A shadowed third party of the ubiquitous language

Alex Tatulchenkov
3 min readMay 4, 2021

Ubiquitous Language is the term that Eric Evans used in his book “Domain-Driven Design — Tackling Complexity in the Heart of Software” to describe a language shared by the team, developers, domain experts, and other involved stakeholders.

The main thing regarding ubiquitous language — there should be no ambiguity in its terms. Usually, it means that a developer and a domain expert should refer to the same business item when they use the same term from the ubiquitous language. But let's take a look at the edge cases from the technical perspective.

Assume we are building a web application for sharing links on any interesting stuff on the internet using PHP language. So the key term here will be an URL. This term will be used in a user story:

As a user, I should be able to share valid links (URLs). Invalid links should be rejected

Let’s imagine what people usually assume when they say a valid URL:

In addition, there is a third party that will be always involved in all scenarios — a PHP interpreter.

PHP interpreter his own opinion, or a few opinions:

we can validate a URL with filter_var($url, FILTER_VALIDATE_URL) or parse URL into parts with parse_url($url) and these functions have a different understanding regarding what is a URL. e.g. filter_var doesn’t support UTF-8 symbols in URL and treats https://мой.домен.бел as invalid.

There is a suggestion to check only that a scheme and a domain name parts are correct:

parse_url($url, PHP_URL_SCHEME) && parse_url($url, PHP_URL_HOST);

Please see the results of the tests to see the difference in the behavior of filter_var and parse_url.

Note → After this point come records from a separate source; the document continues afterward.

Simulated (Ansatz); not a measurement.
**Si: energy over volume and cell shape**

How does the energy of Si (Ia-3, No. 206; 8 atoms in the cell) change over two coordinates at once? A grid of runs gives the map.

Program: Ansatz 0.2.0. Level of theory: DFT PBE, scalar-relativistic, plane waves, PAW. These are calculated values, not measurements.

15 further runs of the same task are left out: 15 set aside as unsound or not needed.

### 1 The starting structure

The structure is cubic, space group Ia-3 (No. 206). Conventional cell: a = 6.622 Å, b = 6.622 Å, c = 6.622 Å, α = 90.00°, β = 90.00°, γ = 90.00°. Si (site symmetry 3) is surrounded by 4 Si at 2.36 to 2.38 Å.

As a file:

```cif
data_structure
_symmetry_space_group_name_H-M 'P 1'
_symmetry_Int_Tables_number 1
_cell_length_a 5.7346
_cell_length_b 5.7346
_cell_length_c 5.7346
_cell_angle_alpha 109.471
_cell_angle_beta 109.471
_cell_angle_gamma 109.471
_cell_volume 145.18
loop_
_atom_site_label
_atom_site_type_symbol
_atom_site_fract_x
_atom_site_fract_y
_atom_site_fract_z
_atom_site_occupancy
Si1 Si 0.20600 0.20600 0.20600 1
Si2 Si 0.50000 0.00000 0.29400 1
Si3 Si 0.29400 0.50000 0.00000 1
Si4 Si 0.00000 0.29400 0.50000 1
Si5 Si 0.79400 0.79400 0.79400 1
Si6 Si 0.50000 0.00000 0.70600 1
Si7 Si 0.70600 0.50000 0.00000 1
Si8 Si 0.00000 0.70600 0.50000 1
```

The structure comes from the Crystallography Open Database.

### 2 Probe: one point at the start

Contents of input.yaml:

So, it looks like we can’t rely on internal PHP functions to validate URLs, can we use any famous lib instead?

There is a well-known beberlei/assert lib but in fact, it reuses validation rules from the Symfony framework. Symfony assumes that the URL is a string that can be matched by the regexp:

As you can see from the comments it even matches IPv6 addresses but doesn’t match http://t_rost.rosfirm.ru/ which is a valid (or not :-) )URL because you can open it in your browser, it points to a real website. At this point, we realize that there is a web server that has its own understanding regarding the validity of the URLs. This happens because there are a number of RFCs that clarify what is a URL:

RFC 1738: Uniform Resource Locators (URL)

Section 3.1: Common Internet Scheme Syntax

RFC 1034:

Section 3.5: Preferred name syntax

RFC 2181: Clarifications to the DNS Specification,

Section 11: Name Syntax

RFC 3986: Uniform Resource Identifier (URI): Generic Syntax

Section 3.2.2: Host

Even more, all URI schemes have their own RFC’s (or multiple RFC’s) and some of them need extra support (for example IDNA/Punycode for host names, etc.)

Ok, what about a browser? As always, different browsers may have their own understandings and different versions of the same browser may implement different RFCs. As an example — Internet Explorer won’t allow cookies on subdomains with underscore(s).

From the human perspective in most cases you can say that if the URL is valid, but did you hear about DWord? The IP address is translated in an equivalent 16bit number:

http://2728368388 is http://162.159.153.4/ (one of the medium.com IP addresses)

What about Hexadecimal representation of IP — http://0xd83ad74e , is this clear that it points to http://216.58.215.78/ (google.com)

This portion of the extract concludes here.